Memory (706) and persistent storage (708) are computer-readable storage media. In an embodiment, memory (706) includes random access memory (RAM) (716) and cache memory (718). In general, memory (706) can include any suitable volatile or non-volatile computer-readable storage media. Software is stored in persistent storage (708) for execution and/or access by one or more of the respective processors (704) via one or more memories of memory (706). In this document, the terms “computer program medium,” “computer usable medium,” and “computer readable medium” are used to generally refer to media such as memory (706) and persistent storage (708).


Persistent storage (708) may include, for example, a plurality of magnetic hard disk drives. Alternatively, or in addition to magnetic hard disk drives, persistent storage (708) can include one or more solid state hard drives, semiconductor storage devices, read-only memories (ROM), erasable programmable read-only memories (EPROM), flash memories, or any other computer-readable storage media that is capable of storing program instructions or digital information.

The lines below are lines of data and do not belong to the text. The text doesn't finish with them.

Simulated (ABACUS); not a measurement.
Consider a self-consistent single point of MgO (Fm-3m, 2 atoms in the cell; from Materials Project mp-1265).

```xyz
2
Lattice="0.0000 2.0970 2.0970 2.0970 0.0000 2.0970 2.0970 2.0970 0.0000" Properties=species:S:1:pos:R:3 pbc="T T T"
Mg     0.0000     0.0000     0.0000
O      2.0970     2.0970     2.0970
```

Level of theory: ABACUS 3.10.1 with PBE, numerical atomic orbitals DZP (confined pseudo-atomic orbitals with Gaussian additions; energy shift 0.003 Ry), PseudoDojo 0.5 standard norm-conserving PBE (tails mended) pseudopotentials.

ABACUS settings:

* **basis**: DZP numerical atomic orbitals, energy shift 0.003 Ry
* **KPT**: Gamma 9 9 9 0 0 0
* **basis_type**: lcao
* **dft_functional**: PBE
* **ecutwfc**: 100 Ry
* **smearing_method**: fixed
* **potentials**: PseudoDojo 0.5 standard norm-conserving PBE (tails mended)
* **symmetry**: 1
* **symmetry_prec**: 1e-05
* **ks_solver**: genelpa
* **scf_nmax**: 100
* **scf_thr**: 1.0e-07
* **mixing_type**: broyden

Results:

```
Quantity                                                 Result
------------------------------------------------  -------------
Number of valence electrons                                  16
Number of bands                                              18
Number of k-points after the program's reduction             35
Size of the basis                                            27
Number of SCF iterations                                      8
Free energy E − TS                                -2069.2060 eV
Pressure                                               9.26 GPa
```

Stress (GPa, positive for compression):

The media used by persistent storage (708) can also be removable. For example, a removable hard drive can be used for persistent storage (708). Other examples include optical and magnetic disks, thumb drives, and smart cards that are inserted into a drive for transfer onto another computer-readable storage medium that is also part of persistent storage (708).


Communications unit (712) provides for communications with other computer systems or devices via a network. In this exemplary embodiment, communications unit (712) includes network adapters or interfaces such as a TCP/IP adapter cards, wireless Wi-Fi interface cards, or 3G or 4G wireless interface cards or other wired or wireless communication links. The network can comprise, for example, copper wires, optical fibers, wireless transmission, routers, firewalls, switches, gateway computers and/or edge servers. Software and data used to practice embodiments can be downloaded to a computer system through communications unit (712) (e.g., via the Internet, a local area network or other wide area network). From communications unit (712), the software and data can be loaded onto persistent storage (708).


One or more I/O interfaces (714) allow for input and output of data with other devices that may be connected to computer system (700). For example, I/O interface (714) can provide a connection to one or more external devices (720) such as a keyboard, computer mouse, touch screen, virtual keyboard, touch pad, pointing device, or other human interface devices. External devices (720) can also include portable computer-readable storage media such as, for example, thumb drives, portable optical or magnetic disks, and memory cards. I/O interface (714) also connects to display (722).


Display (722) provides a mechanism to display data to a user and can be, for example, a computer monitor. Display (722) can also be an incorporated display and may function as a touch screen, such as a built-in display of a tablet computer.


The present embodiments may be a system, a method, and/or a computer program product. The computer program product may include a computer readable storage medium (or media) having computer readable program instructions thereon for causing a processor to carry out aspects of the present embodiments.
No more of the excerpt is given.